Dear Family, Friends, and Community,
Please understand that we may not participate in the festivities of the holidays as you see appropriate. While you are out shopping, attending parties and special events, caroling, ect., we will be at home. We will be keeping our outings to a minimum. We will not be discussing stories of Santa coming down a chimney, and we will not be out shopping with the masses. We will probably not attend the parties we are invited to, and our home will not be elaborately decorated. We may or may not show up at family gatherings, and we may choose to just quietly accept gifts that are given without opening them in front of you.
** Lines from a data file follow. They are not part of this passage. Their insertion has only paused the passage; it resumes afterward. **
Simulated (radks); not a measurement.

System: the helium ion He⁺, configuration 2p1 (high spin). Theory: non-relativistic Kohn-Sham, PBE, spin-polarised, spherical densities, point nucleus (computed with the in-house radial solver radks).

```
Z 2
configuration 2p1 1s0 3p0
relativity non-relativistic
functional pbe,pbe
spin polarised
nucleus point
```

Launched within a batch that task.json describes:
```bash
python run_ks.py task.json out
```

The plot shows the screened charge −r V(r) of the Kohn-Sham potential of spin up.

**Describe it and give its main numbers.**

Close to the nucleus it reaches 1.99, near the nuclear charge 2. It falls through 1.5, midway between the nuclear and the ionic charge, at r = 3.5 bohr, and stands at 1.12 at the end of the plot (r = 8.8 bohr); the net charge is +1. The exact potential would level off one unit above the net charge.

No, we are not mad at anyone. We are not having family problems or trying make a statement on the commercialism of Christmas. We are not ignoring the holidays. As a matter of fact, Christmas is one of our favorite times of the year. We are not against Santa or gift giving. We are not anti social or trying to hurt anyone’s feelings. We do however, have a child with autism.
To a child with autism, the holidays can easily become a nightmare. We want our child to know how special this time of year is and be able to enjoy it in a way that suits him best. The lights, the sounds, the changes, the crowds, it can be overly stimulating to a child like him, whose sensory system is already out of control. He doesn’t understand stories of a stranger coming into our home bringing gifts. He doesn’t function well with a lot of changes. What most of you may take for granted is not easy for him.
We will indeed be celebrating. It may be simple and quiet, but it will be just as important to us as it is to you. Stories of Santa will be replaced with stories of the birth of a very special baby. Gifts will be exchanged quietly and may not all be opened at once. That will be ok with us. We will focus on family and the significance of the holiday.
So please be understanding. We love your invites…. Don’t stop including us. Just understand if we need to say no. Let us know that you want us there, but tell us you are ok if we aren’t. You may not always understand the choices we make, but assume there is a reason and know that we are doing what is best for our son. We want to see all of you, but we may need to see you in smaller, more casual groupings.
Please understand that families like ours may need to do things a little different. That does not make it better or worse, just different. As you go about your festivities, don’t judge that child screaming at the store or crying at the special church service. Don’t assume they are misbehaving, instead respond with compassion. This holiday season, if you take the time to truly reach out to a child with autism, you might find the biggest blessing of all. Happy Thanksgiving and Merry Christmas to you and yours.